| The BIC Boy
Ever wonder where the BIC® logo and name came from? What's with that 8-ball-headed boy with the large cudgel-looking instrument behind his back, anyway?
This logo dates from 1950 when BIC (short for Marcel Bich, the companys founder) ballpoint pens appeared in France bearing this insignia.
In 1952, well-known graphic designer Raymond Savignac created the earliest slogan: "Elle court, elle court, la Pointe BIC® (it runs, it runs, the BIC® point). An ad slogan that'd be a little tricky today, easily conjuring images of blackened front shirt pockets and stained desk drawers, but it served well in that time and place.

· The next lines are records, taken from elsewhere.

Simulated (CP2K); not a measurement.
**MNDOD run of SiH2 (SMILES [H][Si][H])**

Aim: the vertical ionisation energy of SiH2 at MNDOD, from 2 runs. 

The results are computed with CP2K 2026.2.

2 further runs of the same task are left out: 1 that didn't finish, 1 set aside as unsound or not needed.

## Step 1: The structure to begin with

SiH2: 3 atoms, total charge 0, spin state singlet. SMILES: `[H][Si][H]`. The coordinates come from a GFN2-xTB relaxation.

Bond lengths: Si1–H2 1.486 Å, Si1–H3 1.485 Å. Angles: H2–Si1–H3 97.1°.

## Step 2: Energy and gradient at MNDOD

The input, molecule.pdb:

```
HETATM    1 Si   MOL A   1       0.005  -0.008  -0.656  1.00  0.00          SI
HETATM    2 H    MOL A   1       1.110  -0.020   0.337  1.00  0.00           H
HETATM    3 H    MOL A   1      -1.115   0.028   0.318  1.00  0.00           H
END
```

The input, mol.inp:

Then, a decade later, to promote the new tungsten-carbide ballpoint pen, appeared the "BIC Boy." According to BIC's website, "Hoping to catch the eyes of children, he designed a schoolboy with his head replaced by the pens ball and holding a pen behind his back." Strange, but it stuck. "Bille" stands for ball bearing or marble in French, and it's also slang for face or mug. That helps explain the boy's dark, glittering noggin.
So, the year after it was conceptualized, the schoolboy design was placed in front of the BIC letters, becoming the registered trademark we know today. Though it comes from a time when the company made only ballpoint pens, it has become the brand for the entire pantheon of BIC's stationery products, lighters and shaving razors.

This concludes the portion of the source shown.